The Apex Court overturned the finding rendered by the Delhi High Court that pursuant to insertion of section 11(6-A), the scope of enquiry by the Court was confined to ascertaining whether a binding arbitration agreement exists between the parties. The 2019 Amendment to the Arbitration Act has deleted section 11(6A). The SC in Vidya Drolia v. Durga Trading Corporation, has clarified that the rationale behind the insertion of section 11(6A) of the Arbitration Act would continue to apply and guide the Courts on its scope of jurisdiction the pre-arbitration stage.
The contract stipulated that only notified claims of the contractor included in the Final Bill could be referred to arbitration and the decision by the General Manager of Indian Oil Corporation Limited (‘IOCL’) regarding whether or not a claim is a ‘notified claim’ was to be decided by him prior to the arbitration proceedings. The Supreme Court held that if it was decided that a particular claim was not a ‘notified claim’, the claim would be an ‘excepted matter’, excluded from the purview of arbitration.
The Delhi High Court judgment, which was challenged before the Supreme Court had, held that where there is a dispute regarding the decision by the General Manager regarding whether a claim could be categorised as ‘notified claims’, the same was best left to be adjudicated by the Arbitral Tribunal. The High Court further held that unless there was an “open and shut case” that a particular dispute did not fall within the ambit of the arbitration agreement, the matter would have to be resolved by an Arbitral Tribunal. The Court would allow the tribunal to conclude on the matter given the doctrine of Kompetenz Kompetenz, recognised under section 16 of the Act.

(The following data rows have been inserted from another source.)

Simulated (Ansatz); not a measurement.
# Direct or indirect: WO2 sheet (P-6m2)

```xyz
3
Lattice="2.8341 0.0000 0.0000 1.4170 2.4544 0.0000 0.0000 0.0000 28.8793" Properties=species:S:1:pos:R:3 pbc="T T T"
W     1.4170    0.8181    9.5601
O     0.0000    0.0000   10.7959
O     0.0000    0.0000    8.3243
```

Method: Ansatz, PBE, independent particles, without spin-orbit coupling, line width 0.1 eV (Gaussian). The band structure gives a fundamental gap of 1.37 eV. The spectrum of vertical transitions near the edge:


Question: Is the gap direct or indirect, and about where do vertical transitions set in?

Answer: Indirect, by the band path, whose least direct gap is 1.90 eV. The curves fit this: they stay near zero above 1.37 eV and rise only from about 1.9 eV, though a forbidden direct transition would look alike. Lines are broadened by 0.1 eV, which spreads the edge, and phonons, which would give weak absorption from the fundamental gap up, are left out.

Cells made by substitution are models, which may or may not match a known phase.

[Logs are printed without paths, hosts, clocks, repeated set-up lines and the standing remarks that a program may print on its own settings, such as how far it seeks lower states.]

The current judgment by the Supreme Court is significant and, at the same time, raises several concerns.
The 246th Law Commission Report suggested amendments to section 11 of the Arbitration Act as it was observed that a lot of time is spent on the appointment of arbitrators right at the outset of the proceedings, and thus, applications under section 11 were kept pending for many years.
Implementing this amendment, section 11(6A) was introduced in the Arbitration Act, which restricted the scope of the Court’s power requiring it only to examine whether an arbitration agreement exists at the stage of the section 11 proceedings. The Apex Court spelled out the Court’s limited jurisdiction in its judgment in Duro Felguera S.A. v. Gangavaram Port Limited, wherein the Court specifically noted that while the scope of power under section 11(6) was considerably wide based on the decisions in SBP & Co. v. Patel Engg Limited and National Insurance Co. Ltd v. Boghara Polyfab (P) Ltd. However, the legislative policy and purpose of the amendment to minimise the Court’s intervention was required to be respected. The decision in Duro Felguera S.A. was subsequently affirmed by the three-judge decision in Mayavati Trading Private Limited v. Pradyuat Deb Burman.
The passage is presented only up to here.